The sun blinked
Last year, I wrote some text about Shohei Ohtani. I tried to make it clear why this person is important, and why sports’ general penchant for hyperbole is, in this particular case, justified. It resonated with some of you, and maybe you’re wondering what happened next.
Normally a pitcher who hits, he got injured last year and couldn’t pitch this season. He figured “hey, gap year, gonna find myself,” and tried to figure out how to be the best hitter possible. Then he tried to figure out how to be the best baserunner possible. He is 6’4” and 210lb, which is the sort of build that you would expect out of a lumberjack-grade slugger who mashes dingers to the moon and trots, very slowly, around the bases.
In short, you’re either a good baserunner or you’re a good slugger, rarely both. Shohei Ohtani became both. Of course he became both. Why not? Enjoy your gap year, find god and so forth.

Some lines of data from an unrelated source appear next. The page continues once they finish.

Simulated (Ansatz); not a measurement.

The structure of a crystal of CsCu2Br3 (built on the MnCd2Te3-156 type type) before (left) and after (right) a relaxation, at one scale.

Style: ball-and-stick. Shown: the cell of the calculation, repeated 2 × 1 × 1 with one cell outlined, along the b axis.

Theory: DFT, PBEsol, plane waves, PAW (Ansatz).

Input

Statistics are needed now. In baseball history, there had been 5 players to hit 40 home runs & steal 40 bases in a season. Ohtani became the sixth, and then he became the first to hit 50 home runs and steal 50 bases. He also did that during one of the most dominant single-game performances of all time. Watch the aforelinked in full. The call of the 50/50 shot is one thing, but watching the commentator’s brain snap when Ohtani hits his 51st home run is the real slug. Just pure. We can all relate, no?
We seldom witness athletes justify the hype. Injuries happen. In the vacuum, heroes come out of nowhere. Like Freddie Freeman, who soldiered through two injuries to hit the defining play of the whole 2024 season. That home run mirrors one of the most famous home runs – and announcer calls – of all time: game 1 of the World Series at home, 2 outs, walked off, etc. Pure little league stuff, the sort of thing millions of children dream about. The kind of hit that gets you on late-night talk shows, you know?
Oh, don’t worry: they didn’t just win game 1. The Dodgers, along with Shohei Ohtani, won the rest of the World Series. After all, you can’t hit a grand slam like that and not do enough psychic damage to comprehensively win the whole thing. Imagine being on the losing side of that game, knowing the history, the lore, knowing you blew the lead twice. People don’t recover from that fast enough to take 4 more, you know?
Normally, baseball concludes in messier, less interesting fashion. 7 games. Blowouts. Gosh, one season the Rangers might even win. But here, we had the lore, the sheer economic impact of the guy, a whole country watching him at 9am, and it all paid off in the end.
What a season. What a conclusion to it all. And he has 9 years left.